Master of Business (MBA) education loans can be heavy on the pocket for families and funding for such a course in a top-notch business institution in our country or abroad is difficult. Education loans for MBA degrees can differ from other loans as the repayment schedule may differ and interest rate can be low. But, nonetheless, the risk of borrowing money looms large on any family’s financial condition. In case of getting a loan for B-Schools, reading terms and conditions and agreeing to it before taking a loan is important. Taking an MBA loan has many challenges as one has to calculate the moratorium period, interest rates, repayment terms and other aspects. However, there are benefits of taking a loan as it helps to make you independent and one can avail tax benefits. The borrower or co-borrower can avail a benefit under Section 80(E) of Income Tax Act of India.
To prevent falling in traps and missing out on EMIs which can lead to charges and penalties, one can follow 10 easy steps to ensure a healthy loan, according to Jagranjosh.
List of 10 steps are given below:
Gather information before taking loan schemes
Several private and government-owned banks along with non-government banks offer loans for MBA courses. Each has to offer a different set of schemes that ensure students with wide range of needs can get benefits. So it necessary to collect information on all schemes and compare them simultaneously to avoid confusion and one can choose the best suited its needs.
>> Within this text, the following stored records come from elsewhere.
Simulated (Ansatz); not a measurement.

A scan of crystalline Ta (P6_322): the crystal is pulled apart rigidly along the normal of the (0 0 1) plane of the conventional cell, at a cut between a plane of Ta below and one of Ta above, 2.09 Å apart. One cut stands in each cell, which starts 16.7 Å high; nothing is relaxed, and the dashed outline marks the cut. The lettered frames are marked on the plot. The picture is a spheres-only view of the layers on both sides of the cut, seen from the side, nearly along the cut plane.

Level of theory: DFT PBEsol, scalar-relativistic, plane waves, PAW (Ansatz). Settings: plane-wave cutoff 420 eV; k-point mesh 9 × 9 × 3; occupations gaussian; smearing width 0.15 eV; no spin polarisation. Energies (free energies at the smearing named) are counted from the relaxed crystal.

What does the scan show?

Acquire loan without margin money
Banks and lenders have their own top ten institutions in which they offer education loans and depending upon their own preference, the banks and non-banking financial companies lend full or partial funding. The banks at times ask for the margin money to be paid alongside the partial funding which is not a norm and the borrower must negotiate with the lender. Some banks and lenders do not ask for margin money and one should always aim to go for loan without margin money. The banks and lenders have prerequisite norms on education loan and one should always check for margin money rules.
Negotiate loan processing fee
Banks always ask for a fee for processing of loans. The charge from 0.50 per cent can go upto 1 per cent or Rs 2000 whichever is higher. Some lenders charge a flat Rs 5000. However, most of the NBFCs and private banks do not charge loan processing fee. In case of a merit student, the banks often waive off the fee. So, one should be aware of the charge and must try to negotiate with the banker.
Interest rate must be evaluated
Banks declare interest rate for educational loans as Base Rate plus Additional rate of interest. It must be noted that final interest rate for MBA loans are decided by adding up the two and one must check the base rate of the bank and add the additional rate given by the bank to avoid confusion.
Moratorium period interest rate
Borrowers must learn that during the moratorium period the banks often charge compound interest rate due to wrong entry of the moratorium period. They must ensure that the correct period is entered and only simple interest is charged by banks. Students must ensure that they are not charged wrongly by checking the bank loan statement.
Floating interest rate over fixed interest rate
Floating interest rate must be opted during taking of MBA loans as the rate changes with according to the base rate. If the banks base rate is lowered then the interest will also come down.
If possible start paying loans during moratorium period
Starting to repay loans during moratorium period will often reduce the interest by 0.50 per cent or 1 per cent. This will help in lessening of the financial burden during repayment period.
Work experience matters
Top MBA colleges prefer candidates with work experiences and banks also ease up on the interest rates by 0.25 per cent to 0.50 per cent. MBA students can negotiate with the banks to get lower interest rates if they are working individuals.
Female MBA aspirants to get loan favour
Several MBA colleges promote gender diversity during admission by taking in larger group of female students. Similarly, banks and NBFCs prefer women loanees and they can easily negotiate moratorium period, interest rates, repayment terms and other aspects.
As written above that the borrower can avail tax benefit, the education loan is exempted under income tax and thus the borrowers can pay the debt over a longer period of time. Generally, students take 1 year to 9 years to repay loans. So, there is no reason to hurry for students as banks may also offer lower interest rates with longer repayment period. Students can take their time and choose the right option.